Self-Regulatory Organizations; Chicago Mercantile Exchange Inc.; 
Notice of Filing and Immediate Effectiveness of Proposed Rule Change To 
Allow the LSOC With Excess Model for CFTC-Regulated Swaps

February 26, 2014.
    Pursuant to Section 19(b)(1) of the Securities Exchange Act of 1934 
(``Act'' or ``Exchange Act''),\1\ and Rule 19b-4 thereunder,\2\ notice 
is hereby given that on February 12, 2014, Chicago Mercantile Exchange 
Inc. (``CME'' or the ``Exchange'') filed with the Securities and 
Exchange Commission (``Commission'') the proposed rule change described 
in Items I, II, and III below, which Items have been prepared primarily 
by CME. CME filed the proposal pursuant to Section 19(b)(3)(A) of the 
Act,\3\ and Rule 4(f)(4)(ii).\4\ thereunder so that the proposal was 
effective upon filing with the Commission. The Commission is publishing 
this notice to solicit comments on the proposed rule change from 
interested persons.
---------------------------------------------------------------------------

    \1\ 15 U.S.C. 78s(b)(1).
    \2\ 17 CFR 240.19b-4.
    \3\ 15 U.S.C. 78s(b)(3)(A).
    \4\ 17 CFR 240.19b-44(f)(4)(ii).
---------------------------------------------------------------------------

I. Self-Regulatory Organization's Statement of the Terms of Substance 
of the Proposed Rule Change

    CME is filing a proposed rule change that is limited to its 
business as a derivatives clearing organization. More specifically, the 
proposed rule change would make amendments to its rules that would 
offer FCMs and their cleared swaps customers the option to transmit 
collateral specifically attributed to a cleared swap customer under an 
``LSOC with excess'' model.

II. Self-Regulatory Organization's Statement of the Purpose of, and 
Statutory Basis for, the Proposed Rule Change

    In its filing with the Commission, CME included statements 
concerning the purpose and basis for the proposed rule change and 
discussed any comments it received on the proposed rule change. The 
text of these statements may be examined at the places specified in 
Item IV below. CME has prepared summaries, set forth in sections A, B, 
and C below, of the most significant aspects of such statements.

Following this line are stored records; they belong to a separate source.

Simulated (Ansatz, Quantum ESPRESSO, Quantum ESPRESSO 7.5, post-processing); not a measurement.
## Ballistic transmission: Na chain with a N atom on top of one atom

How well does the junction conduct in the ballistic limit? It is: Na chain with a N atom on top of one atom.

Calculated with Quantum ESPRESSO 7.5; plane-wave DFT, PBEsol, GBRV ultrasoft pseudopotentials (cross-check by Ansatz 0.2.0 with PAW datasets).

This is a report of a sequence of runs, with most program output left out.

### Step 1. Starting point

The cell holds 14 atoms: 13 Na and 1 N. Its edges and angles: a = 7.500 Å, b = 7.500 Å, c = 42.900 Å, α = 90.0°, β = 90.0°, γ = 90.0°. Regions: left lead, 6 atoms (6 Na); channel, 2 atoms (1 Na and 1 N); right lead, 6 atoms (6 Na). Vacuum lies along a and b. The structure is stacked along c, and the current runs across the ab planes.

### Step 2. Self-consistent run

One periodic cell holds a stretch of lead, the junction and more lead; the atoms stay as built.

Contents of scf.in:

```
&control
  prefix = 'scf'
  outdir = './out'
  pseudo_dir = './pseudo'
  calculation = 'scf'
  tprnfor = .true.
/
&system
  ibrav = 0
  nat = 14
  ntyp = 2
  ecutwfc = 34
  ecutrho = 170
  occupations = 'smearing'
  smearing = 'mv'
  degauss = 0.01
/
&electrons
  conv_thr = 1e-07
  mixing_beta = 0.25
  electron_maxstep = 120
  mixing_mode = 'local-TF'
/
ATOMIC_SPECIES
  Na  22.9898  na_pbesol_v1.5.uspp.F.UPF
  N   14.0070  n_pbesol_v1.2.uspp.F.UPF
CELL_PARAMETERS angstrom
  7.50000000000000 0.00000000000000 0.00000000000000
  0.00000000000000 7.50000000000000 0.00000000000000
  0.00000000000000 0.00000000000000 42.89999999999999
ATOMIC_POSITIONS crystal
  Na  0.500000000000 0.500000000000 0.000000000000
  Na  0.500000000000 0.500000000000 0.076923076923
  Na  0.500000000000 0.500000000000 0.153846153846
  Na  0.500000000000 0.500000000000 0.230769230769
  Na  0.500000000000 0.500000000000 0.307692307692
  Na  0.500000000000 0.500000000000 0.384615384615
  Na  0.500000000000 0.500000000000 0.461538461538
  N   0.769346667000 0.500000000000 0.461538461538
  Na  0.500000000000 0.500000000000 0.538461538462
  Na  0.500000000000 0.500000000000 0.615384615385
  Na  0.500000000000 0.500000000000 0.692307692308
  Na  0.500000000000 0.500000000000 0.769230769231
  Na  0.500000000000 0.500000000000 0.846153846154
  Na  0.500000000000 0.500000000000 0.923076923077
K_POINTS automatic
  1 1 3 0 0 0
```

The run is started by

A. Self-Regulatory Organization's Statement of the Purpose of, and 
Statutory Basis for, the Proposed Rule Change

    CME is registered as a derivatives clearing organization with the 
Commodity Futures Trading Commission and currently offers clearing 
services for many different futures and swaps products. With this 
filing, CME proposes to add new rules to permit futures commission 
merchants (``FCMs'') to transmit collateral of cleared swaps customers 
to CME that is in excess of the CME requirement for such customers. The 
changes by their terms relate only to swaps and do not affect security-
based swaps and therefore will be effective on filing.
    On November 14, 2012, CME implemented the Legally Segregated 
Operationally Commingled (``LSOC'') regime for the protection of 
Cleared Swap Customers in accordance with Part 22 of the Commodity 
Futures Trading Commission's (``CFTC'') Regulations. At that time, LSOC 
was implemented in a ``no excess'' mode, that is, any collateral value 
deposited by an FCM with a derivatives clearing organization (``DCO'') 
in excess of the aggregate client minimum performance bond margin 
requirement, to the extent it is not been explicitly identified by the 
FCM as being provided by the firm, would be treated as unallocated 
cleared swap customer value without attribution to a specific cleared 
swaps customer. In this ``no excess'' model, the LSOC value for each 
cleared swaps customer is presumed to be its performance bond 
requirement at the last settlement cycle and any collateral on deposit 
at the DCO in excess of such requirement aggregate of the customer

[[Page 12253]]

initial margin requirements, is not used by the DCO for any purpose 
after an FCM default.
    The proposed rule changes that are the subject of this filing offer 
FCMs and their cleared swaps customers the option to transmit 
collateral specifically attributed to a cleared swap customer under an 
``LSOC with excess'' model. These changes are part of a coordinated 
futures industry effort. CFTC Regulation 22.13(c) provides requirements 
for FCMs to transmit such excess. Specifically, Regulation 22.13(c) 
states that:

    (c) A futures commission merchant may transmit to a derivatives 
clearing organization any collateral posted by a Cleared Swaps 
Customer in excess of the amount required by the derivatives 
clearing organization if:
    (1) the rules of the derivatives clearing organization expressly 
permit the futures commission merchant to transmit collateral in 
excess of the amount required by the derivatives clearing 
organization; and (2) the derivatives clearing organization provides 
a mechanism by which the futures commission merchant is able to, and 
maintains rules pursuant to which the futures commission merchant is 
required to, identify each Business Day, for each Cleared Swaps 
Customer, the amount of collateral posted in excess of the amount 
required by the derivatives clearing organization.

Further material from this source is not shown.